Do you remember anything about Nipsey and Jeezy’s interactions at that show?

At that show, they sat in the back and had their little gang pow-wow (laughs). They were genuinely friends before anything. Nip would call [Jeezy] for advice. He helped walk Nip into his first deal. I don’t know the exact story. But, [Jeezy] told me that when Nip was about to sign one of these deals, he called [Jeezy] and he put the play together. I wouldn’t say afterwards Jeezy got overlooked, but a lot of people probably don’t know the influence he had on helping Nip get signed when it happened. Jeezy didn’t do it all on his own. But, he definitely helped influence it and was one of the first people that really believed in Nip and was telling people that Nip is fire.

What are some fun things you and Jeezy did on tour?

Jeezy and I, over this time, have built a nice friendship outside of [me] being his DJ. When we were in Dubai, we went on the safari tour together. We rode in a Land Cruiser off-road. I have a son and we take our kids to Dave & Busters. When we out on the road, he makes sure his team is good. If he does something, the team is going to do something. We’ll rent out a room in a bowling alley. We were in Vegas and were all kicking it at Top Golf.

What’s coming up next?

I don’t want to speak too much and give away too much. But, TM104 will be here within the next month and a half (as of May 30). We have big features. I’ve helped with a few joints. We have a few of the hot, young guys in the street right now. We have some classics. We got it. We got the Trap or Die sound and the new sound.

When did he tell you that this was going to be his last album?

Being all the way honest, if anybody knows, this is his last album... wait, let me see how I can put this (laughs).

Is it his last album on a major label?

He told me this was going to be the last hurrah. I don’t really want to speak on it and give away too much. I’ll put it like this, my boy Jeezy ain’t going nowhere. He’s working on films and acting. He’s got his hand in a lot.

Is there a collaboration on TM104 that you think is going to shock people?

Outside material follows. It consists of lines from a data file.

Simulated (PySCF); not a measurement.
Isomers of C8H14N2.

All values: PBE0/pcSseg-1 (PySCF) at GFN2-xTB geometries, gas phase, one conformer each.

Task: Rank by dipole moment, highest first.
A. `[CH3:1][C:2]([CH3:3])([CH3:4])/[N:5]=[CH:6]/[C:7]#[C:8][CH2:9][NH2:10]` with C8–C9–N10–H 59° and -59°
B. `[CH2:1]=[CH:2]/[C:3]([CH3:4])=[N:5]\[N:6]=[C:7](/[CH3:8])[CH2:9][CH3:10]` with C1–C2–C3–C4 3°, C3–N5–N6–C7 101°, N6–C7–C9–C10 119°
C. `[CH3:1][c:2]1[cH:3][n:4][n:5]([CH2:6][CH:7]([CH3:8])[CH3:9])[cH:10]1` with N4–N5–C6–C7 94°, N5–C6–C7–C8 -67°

Yeah, I’m not going to reveal it. But, there might be more than one. My brother’s been working and he’s been strategically doing what he needs to do. He takes pride in his project. Please believe when it comes out, it’s going to be right.

What are y’all doing next year for the 15th anniversary of the album that started it all: TM101?

We’re probably going to hit the road. I know we got two tours coming up, then the TM104 tour. Then, we go overseas to Europe at the beginning of the year. It’s going to be a busy year. I want people to be on the look out and be ready.